According to Halversen, Austin, Texas-based TriActive has some 70 MSPs in its TriMSP program.

"The list price is $2.25 per-desktop, per-month for the partner for the desktop management suite. If they only want patch management, that's $1.15 or so a desktop. We're finding partners who are going to revenue in 10 to 15 days [after plugging in TriMSP]. We've got a partner who's been to revenue in six days. Whereas before, they were putting out $50,000 [for software] and not getting to revenue in six months," Halversen said.

Companies with MSP roots now going after business in the channel aren't limited to providers of server and desktop management services. There's Connectwise, a Tampa, Fla.-based MSP that now sells its PSA tools to MSPs and other VARs. Tucan Technologies, based in Los Angeles, offers hosted e-mail, Web and backup services to the channel.

"We started as an MSP, but after a while it just made more sense for us to sell outsourced IT solutions to channel clients," said Tucan President Thom O'Bryon.

Next: There's Always A Catch

There's Always A Catch

Several years ago, Oli Thordarson tried selling managed services through the channel. He decided it wasn't worth it.

"We just decided we were paddling upstream and we dropped it. We even had a deal with Ingram and they were trying to push us into the Venture Tech guys. I said, 'Look we're just not interested in selling'," said the CEO of Alvaka Networks, Huntington Beach, Calif.

Thordarson found VARs to be too set in their ways to make the necessary changes to sell managed services.

"Resellers had problems reselling our services for a couple reasons. They couldn't understand what we were doing and they couldn't articulate that to their clients. They could sell a packaged product but not an intangible service at a higher price.

"That was because they were selling to the wrong demographic and the wrong 'psychographic'," Thordarson said, referring to his term for customers "with the right mentality, who really care about [network] performance."

Like Thordarson, InCompass IT President Tim Lambrecht runs an established MSP built on a Nimsoft-powered NOC. He is also critical of supposedly quick routes to managed services but believes there are enough resellers out there who "get it" to make outsourcing a viable option.

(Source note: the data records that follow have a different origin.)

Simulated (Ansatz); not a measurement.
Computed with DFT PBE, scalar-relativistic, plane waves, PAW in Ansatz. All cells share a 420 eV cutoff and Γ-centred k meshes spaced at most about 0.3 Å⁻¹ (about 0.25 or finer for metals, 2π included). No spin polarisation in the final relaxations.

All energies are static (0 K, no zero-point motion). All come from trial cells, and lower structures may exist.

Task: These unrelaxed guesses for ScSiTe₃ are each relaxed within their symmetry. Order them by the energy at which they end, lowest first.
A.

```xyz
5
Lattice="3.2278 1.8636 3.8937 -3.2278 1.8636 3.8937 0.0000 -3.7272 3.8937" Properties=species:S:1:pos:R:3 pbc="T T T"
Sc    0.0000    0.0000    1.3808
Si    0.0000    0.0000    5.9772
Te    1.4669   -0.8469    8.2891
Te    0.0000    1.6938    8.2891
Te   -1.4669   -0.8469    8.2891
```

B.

"I think that the MSP resellers who are going to be successful are the ones that have been in the MSP business. It's one thing to say that you're offering a service and another to understand what service you're offering," Lambrecht said.

InCompass IT still has direct clients, mostly near its headquarters in the St. Paul, Minn., area. But the MSP is "maybe two to five years out" from working solely through resellers, Lambrecht said.

"I think we're headed toward becoming a pure vendor of MSP services. It's just that we don't have a reseller in our own area that we could partner up with," he said.

Meanwhile, Thordarson hasn't ruled out testing the channel again. "It's probably inevitable that we'll go back into selling to resellers. We were ahead of the market. Just because we were a reseller and an MSP didn't mean we recognized the needs of potential reseller partners. I see things going on in the marketplace where there is more of a demand for what we wanted to do before," he said.

Two years ago, he said, Alvaka had to explain its value proposition to every client. "We had to somehow hold the prospect's attention before they looked at us cross-eyed," he said. "Today, you go in and talk about monitoring systems and they get it."